Don’t fall for these presentation myths

More data isn’t always better.
By Kristen Rampe, CPA

Depending on your career trajectory, it's likely that public speaking will play a small but important part of your role as a CPA. This can include presentations to clients, boards, peer groups, and maybe even larger audiences.

A tiny number of people actually relish the task of speaking in front of others. This leaves the vast majority of us agonizing over whether or not we will say the right thing.  

It's no wonder I see so many presenters cling to the safety of bullet-point-packed slides, reading word-for-word, as the audience's eyes glaze over. Presenting can be scary.

Over the past few years, I've identified some common myths related to accounting presentations. In this article, I've enlisted the help of a couple of my peers in the field to help me debunk them, and share our top tips to help you become a more effective and confident presenter.

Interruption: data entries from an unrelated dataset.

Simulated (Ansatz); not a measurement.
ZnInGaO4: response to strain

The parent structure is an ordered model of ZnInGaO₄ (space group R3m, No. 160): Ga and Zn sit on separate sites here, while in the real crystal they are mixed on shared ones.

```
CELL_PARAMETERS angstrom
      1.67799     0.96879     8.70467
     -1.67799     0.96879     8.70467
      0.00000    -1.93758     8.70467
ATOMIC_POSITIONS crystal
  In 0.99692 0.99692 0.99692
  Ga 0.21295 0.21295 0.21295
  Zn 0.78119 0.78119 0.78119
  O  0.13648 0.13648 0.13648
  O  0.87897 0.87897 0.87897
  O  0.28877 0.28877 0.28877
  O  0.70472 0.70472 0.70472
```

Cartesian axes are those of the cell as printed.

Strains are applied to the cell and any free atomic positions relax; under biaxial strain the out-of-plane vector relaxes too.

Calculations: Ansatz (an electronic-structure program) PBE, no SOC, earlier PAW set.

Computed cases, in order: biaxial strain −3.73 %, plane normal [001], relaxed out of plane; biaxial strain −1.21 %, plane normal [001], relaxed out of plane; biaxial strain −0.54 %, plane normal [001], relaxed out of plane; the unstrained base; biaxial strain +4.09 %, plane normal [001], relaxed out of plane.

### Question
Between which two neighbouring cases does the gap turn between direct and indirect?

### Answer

Myth No. 1: Accountants are good with numbers, not public speaking.

As a CPA, you regularly communicate with colleagues, clients, and people in your community. You've likely learned to be very effective at giving the people you're interacting with the information they want, in the way they need it.

Presenting to a group has a lot of similarities. 

"Many CPAs don't think they have the skills to deliver great presentations. It doesn't feel like a natural thing, so they're hesitant to do it," said Meahgan Pear, national senior marketing manager at BDO in Grand Rapids, Mich.

If you feel less than comfortable with presenting, my top recommendation is to practice, practice, practice. Deliver your presentation in front of the mirror or to your friends or record it on your phone. Repeat it until you feel ready to ride with no hands (or maybe no slides).

Pear, who works with CPAs to improve their presentation skills, suggests trying an improv class. "There's an element of improv in a presentation. Being comfortable in that space will help you relax," she said, and I agree. Having taken improv classes for several years, I've learned that it requires creativity, spontaneity, and vulnerability. These same qualities make for great communicators.

Myth No. 2: Accounting doesn't lend itself to telling stories.

"I appreciate presenters who can take a complicated subject and pull out the why, not just the what. Storytelling can make a significant difference," said Brian Kreischer, CPA, managing partner with Frank, Rimerman + Co. LLP in the San Francisco area.

When formulating your presentation, consider what you want your audience to take away and how you want them to feel, Kreischer suggests. "What outcome are you interested in? Do you want the audience to feel reassured, informed, or persuaded? I find thinking this through might change how I say something," Kreischer said.

Kreischer adds that having a common theme or story in a presentation can make the information you're sharing more memorable.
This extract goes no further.